Today, we made a group of tieflings, with horns, hooves, tails, and blue skin.
Then, we went planet hunting. The GM was confused about our complete disinterest in the plot, but went with it. Including letting us eventually find a planet inhabited by humans and orcs that was at a medieval level of technology.
We made it a point to "accidentally" crash the ship on a remote island on the planet. GM is frustrated, of course. We've previously gone through four ships in two sessions.
Anyway, once we land, my character turns to the others and goes, "Okay, some of you roll shaman, I'll set up the defenses to keep Kil'jaden from discovering us while we contact the Alliance."
It was at that point the GM realized we were draenei and aborted the game.

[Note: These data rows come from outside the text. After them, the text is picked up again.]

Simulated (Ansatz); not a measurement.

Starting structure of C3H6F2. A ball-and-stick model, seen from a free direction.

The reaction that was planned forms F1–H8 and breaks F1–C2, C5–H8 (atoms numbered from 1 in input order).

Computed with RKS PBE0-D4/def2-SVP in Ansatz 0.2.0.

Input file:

One of the races in WoW is the Draenei, a race of aliens who have blue, purple, or greyish skin, long tails, goatlike legs, horns, and small tentacles growing out of the bottoms of their skulls around the jawline.
The race arrived on Azeroth - the world Warcraft is set on - via crashing their spaceship, the Exodar, on a remote island. Shaman is a class in WoW that, originally, could only be taken by the Draenei for the Alliance faction. (Horde had a lot more races that could take the class, but before the Draenei were introduced no Alliance characters could. Ditto for Horde playing Paladins - until Blood Elves came along, only Alliance characters could be Paladins.)
All gibberish to me, I did some landscaping for a guy in Seattle that had to sell his house because he was laid off from work because he played it too much and had to have an intervention and everything.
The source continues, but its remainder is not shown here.